Linux – Optimize Linux file system for reading ~500M small files

filesystemslinuxnetwork-attached-storageperformancestorage

We're seeing performance problems on a file system that contains ~500 M files that are relatively small (typically tens of kb) and ~150 K directories. Files access is predominantly reads and writes are fairly rare. Files are mostly stored in a hashed directory hierarchy with ~30K files per directory, but in some cases there can be up to 500 K files in one directory.

The server shares the file system to ~10 client machines.

Getting directory listings is often slow and sometimes also reading files by absolute paths, even locally.

This is a physical server that runs Ubuntu 12.04.4 (kernel: 3.8.0 / x86_64) and we use ext4 on a hardware RAID-6 volume.

What would be a recommended file system setup in this scenario?

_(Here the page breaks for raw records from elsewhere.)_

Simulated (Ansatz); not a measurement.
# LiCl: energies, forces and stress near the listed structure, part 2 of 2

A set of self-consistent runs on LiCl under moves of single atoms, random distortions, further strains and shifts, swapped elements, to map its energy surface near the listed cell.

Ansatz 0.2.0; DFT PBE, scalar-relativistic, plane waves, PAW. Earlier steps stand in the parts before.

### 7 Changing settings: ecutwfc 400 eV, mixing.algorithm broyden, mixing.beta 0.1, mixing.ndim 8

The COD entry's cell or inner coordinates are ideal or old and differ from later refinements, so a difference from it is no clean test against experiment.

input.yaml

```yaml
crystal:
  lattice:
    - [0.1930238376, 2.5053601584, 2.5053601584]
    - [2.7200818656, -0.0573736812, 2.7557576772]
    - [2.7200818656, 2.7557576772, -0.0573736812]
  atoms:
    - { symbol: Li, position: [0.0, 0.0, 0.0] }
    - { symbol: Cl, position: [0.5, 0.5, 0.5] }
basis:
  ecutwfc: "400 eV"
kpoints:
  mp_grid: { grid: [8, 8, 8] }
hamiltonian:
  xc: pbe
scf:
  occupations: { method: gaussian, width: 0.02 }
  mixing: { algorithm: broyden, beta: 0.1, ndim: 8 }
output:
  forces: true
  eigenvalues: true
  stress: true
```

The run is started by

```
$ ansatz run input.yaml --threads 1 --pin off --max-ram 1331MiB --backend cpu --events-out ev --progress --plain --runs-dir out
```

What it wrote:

  • is there a file system particularly well suited for this case (e.g. ext4, xfs, btrfs, …)?
  • what kind of RAID configuration (e.g. sw vs. hw, RAID level etc.) should we use?
  • what about the file sharing setup (technology [e.g. NFS vs. competition], configuration, …)?

Best Answer

When you have a problem like this, you have to:

  • obtain all requirements (latency, bandwidth, redundancy, reliability, security, required features...)
  • analyse the current systems. If they are none, create test environments. Understand how all components work. Understand the current and the expected load.
  • add system monitoring (with graphs) for both production and test systems. Monitor at least CPU usage, network usage and Disk I/O usage.
  • create test servers and load test them. Load test with synthetic benchmarks not only with micro-benchmarks.

Use stable versions of recent OS with latest stable kernel.